On June 29, the Supreme Court held that the EPA violated the Clean Air Act when it decided in 2002 and 2012 that it was “appropriate and necessary” to regulate mercury emissions from power plants. The Supreme Court found that the EPA failed to consider the cost at the initial point of the rule making process. This decision will require lower courts to figure out what happens next. It is unclear if this ruling will have a material impact on coal plant retirements. The EPA required plants to meet the MATS standard by April 2015 and many plants have made the necessary investments to meet the EPA’s MATS standards. A relatively large number of plants were granted a one year extension until April 2016 to meet these MATS standards. It is too early to tell how the ruling will impact these plants. Texas tops the list of states with generation plants operating under the MATS extension, some 16,500 MWs. The possible relief offered to coal plant owners may not be enough to save them in the face of the continued low price of natural gas. In April, for the first time, the US generated more of its electricity from gas than from coal. Coal generation declined by 3,300 GWs in 2014 and the EIA expects this decline to increase to 22,900 GWs in 2015.

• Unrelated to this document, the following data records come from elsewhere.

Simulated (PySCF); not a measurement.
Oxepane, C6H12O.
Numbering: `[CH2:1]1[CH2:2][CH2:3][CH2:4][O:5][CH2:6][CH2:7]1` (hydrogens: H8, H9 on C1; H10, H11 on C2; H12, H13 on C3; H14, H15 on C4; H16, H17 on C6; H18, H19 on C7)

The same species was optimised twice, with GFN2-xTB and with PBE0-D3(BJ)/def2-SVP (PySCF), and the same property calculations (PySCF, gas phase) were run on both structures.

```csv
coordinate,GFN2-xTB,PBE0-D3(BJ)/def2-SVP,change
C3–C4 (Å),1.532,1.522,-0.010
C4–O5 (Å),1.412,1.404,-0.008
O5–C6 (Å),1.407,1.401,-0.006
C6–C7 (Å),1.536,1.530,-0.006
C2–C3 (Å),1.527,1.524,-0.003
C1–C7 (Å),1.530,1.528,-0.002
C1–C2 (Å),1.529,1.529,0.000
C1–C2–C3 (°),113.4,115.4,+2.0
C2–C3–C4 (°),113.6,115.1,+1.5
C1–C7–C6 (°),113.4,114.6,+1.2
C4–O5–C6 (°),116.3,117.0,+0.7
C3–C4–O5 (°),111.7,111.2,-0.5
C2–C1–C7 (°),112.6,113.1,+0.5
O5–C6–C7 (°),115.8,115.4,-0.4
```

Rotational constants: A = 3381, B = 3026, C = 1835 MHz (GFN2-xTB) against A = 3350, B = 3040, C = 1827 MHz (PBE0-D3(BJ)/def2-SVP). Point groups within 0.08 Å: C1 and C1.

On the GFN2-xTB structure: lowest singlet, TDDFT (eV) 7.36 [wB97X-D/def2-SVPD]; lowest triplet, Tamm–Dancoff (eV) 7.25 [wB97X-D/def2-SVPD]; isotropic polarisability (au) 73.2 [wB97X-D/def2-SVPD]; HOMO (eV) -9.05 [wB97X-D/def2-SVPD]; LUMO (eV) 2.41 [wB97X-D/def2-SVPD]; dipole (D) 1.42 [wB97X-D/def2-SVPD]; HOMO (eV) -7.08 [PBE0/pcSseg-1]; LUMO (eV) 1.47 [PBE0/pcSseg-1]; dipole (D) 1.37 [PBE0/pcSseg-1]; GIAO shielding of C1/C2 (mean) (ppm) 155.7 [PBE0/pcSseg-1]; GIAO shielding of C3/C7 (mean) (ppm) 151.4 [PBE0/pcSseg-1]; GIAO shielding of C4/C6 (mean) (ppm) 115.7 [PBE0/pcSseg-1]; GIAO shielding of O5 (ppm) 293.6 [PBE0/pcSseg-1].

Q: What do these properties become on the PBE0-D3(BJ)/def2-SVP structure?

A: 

Federal Energy Legislation

A wide variety of energy legislation was recently introduced in the House and in the Senate. Commentators suggest that in spite of partisan politics we might actually see this result in comprehensive energy legislation. This optimism is driven by the general consensus that we need to make significant investments in our natural gas and electricity infrastructure. The new legislation addresses many energy related categories including energy efficiency, infrastructure, and supply. We will continue to monitor the House Energy and Commerce Committee and the Senate Energy and Natural Resources Committee as these various bills work their way through the legislative process.

As noted earlier, all of these legal and regulatory developments create market uncertainty. We have experienced times of market uncertainty and there is no doubt that when market rules are not clear and/or are subject to change, volatility increases. While it is too early to predict how these various changes will impact the market, the uncertainty that is driven by these proposed changes is another reason for clients to take a close look at ways to take advantage of the current low energy prices and limit their exposure to future energy price volatility.

 

1 Lower energy prices, however, have been largely offset by increases in capacity prices.